| title | FinQuery | ||||
|---|---|---|---|---|---|
| emoji | 📊 | ||||
| colorFrom | blue | ||||
| colorTo | green | ||||
| sdk | docker | ||||
| app_port | 7860 | ||||
| tags |
|
||||
| license | mit | ||||
| short_description | OpenEnv RL environment for financial agent reasoning |
An OpenEnv-compatible RL environment simulating a financial data terminal for training agents on multi-step analytical reasoning.
FinQuery is an RL environment where an agent operates like a financial analyst at a data terminal. The agent must decide which data to fetch, in what order, and how to combine it to answer verifiable financial questions.
Every reset() call generates a unique question through procedural task generation. The agent interacts with deterministic financial data tools across multi-step episodes with dense per-step rewards.
Data coverage: 25 companies across 7 sectors, 9 years (2017-2025), producing tens of thousands of unique training episodes.
| Sector | Companies | Count |
|---|---|---|
| Technology | AAPL, MSFT, GOOGL, META, NVDA, ORCL, CRM | 7 |
| Automotive | TSLA, F, GM, TM | 4 |
| Banking | JPM, BAC, WFC, GS | 4 |
| Retail | AMZN, WMT, COST | 3 |
| Healthcare | JNJ, UNH, PFE | 3 |
| Energy | XOM, CVX | 2 |
| Industrials | CAT, BA | 2 |
Years: 2017-2025 (9 years) Total records: 25 tickers x 9 years = 225 financial records, each with 5 financial statements and 10 computed ratios.
All monetary figures are in millions USD. Data is synthetic but internally consistent.
Each task is procedurally generated on every reset(). No two episodes are identical.

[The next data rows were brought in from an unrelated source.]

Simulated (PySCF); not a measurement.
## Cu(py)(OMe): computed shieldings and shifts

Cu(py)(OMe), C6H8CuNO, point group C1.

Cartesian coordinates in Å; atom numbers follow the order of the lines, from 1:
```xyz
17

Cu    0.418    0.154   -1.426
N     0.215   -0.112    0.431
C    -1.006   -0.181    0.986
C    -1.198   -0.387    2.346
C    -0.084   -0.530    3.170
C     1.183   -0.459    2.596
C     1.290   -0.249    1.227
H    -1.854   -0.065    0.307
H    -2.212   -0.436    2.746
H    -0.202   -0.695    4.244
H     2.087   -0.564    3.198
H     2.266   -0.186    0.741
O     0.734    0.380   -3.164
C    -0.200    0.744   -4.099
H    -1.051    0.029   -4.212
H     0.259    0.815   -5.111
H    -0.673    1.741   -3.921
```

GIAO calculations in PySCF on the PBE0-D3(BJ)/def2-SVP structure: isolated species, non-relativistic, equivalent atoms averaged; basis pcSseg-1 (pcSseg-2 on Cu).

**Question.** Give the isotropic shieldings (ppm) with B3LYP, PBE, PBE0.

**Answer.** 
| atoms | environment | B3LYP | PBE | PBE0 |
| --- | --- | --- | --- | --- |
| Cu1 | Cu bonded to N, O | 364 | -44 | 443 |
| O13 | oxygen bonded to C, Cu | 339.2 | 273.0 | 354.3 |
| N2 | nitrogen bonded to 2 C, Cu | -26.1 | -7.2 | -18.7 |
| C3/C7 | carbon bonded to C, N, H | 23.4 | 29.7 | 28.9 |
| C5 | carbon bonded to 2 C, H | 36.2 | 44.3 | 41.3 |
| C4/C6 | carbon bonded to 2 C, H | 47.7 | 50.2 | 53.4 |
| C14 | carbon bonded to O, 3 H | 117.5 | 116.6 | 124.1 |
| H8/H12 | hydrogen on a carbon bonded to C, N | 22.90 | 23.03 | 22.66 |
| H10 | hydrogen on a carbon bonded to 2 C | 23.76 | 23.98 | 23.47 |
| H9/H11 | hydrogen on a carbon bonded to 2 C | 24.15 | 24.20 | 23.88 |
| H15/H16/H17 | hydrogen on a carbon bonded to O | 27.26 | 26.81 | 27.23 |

| Difficulty | Randomized Parameters | Unique Tasks |
|---|---|---|
| Easy | 25 tickers x 9 years x 11 metrics | ~2,475 |
| Medium | 7 sectors x company combos x 5 ratios x 9 years | hundreds |
| Hard | C(25,3) companies x year windows x 6 anomaly patterns | thousands |
| Composite | Weighted mix of all difficulties | unlimited |
Compute a financial metric for a randomly selected company and year. Metrics: net profit margin, gross margin, operating margin, debt-to-equity, ROA, ROE, FCF margin, annual price change, capex-to-revenue, EPS growth, revenue growth.
Example prompts:
"What was Apple's net profit margin for fiscal year 2022?" "What was NVIDIA's return on equity (ROE) for fiscal year 2024?" "What was Pfizer's year-over-year revenue growth rate for fiscal year 2022?"
Grader: |error| < 0.05 = 0.99, < 0.50 = 0.50, else 0.01
Compare a financial ratio across companies within a sector against the sector median. 5 ratios: P/E, P/B, EV/EBITDA, ROE, debt-to-equity.
Example prompts:
"Among Apple, Microsoft, and NVIDIA, which had the most favorable P/E ratio relative to the Technology sector median in 2023?" "Between ExxonMobil and Chevron, which had the more favorable debt-to-equity ratio relative to the Energy sector median in 2022?"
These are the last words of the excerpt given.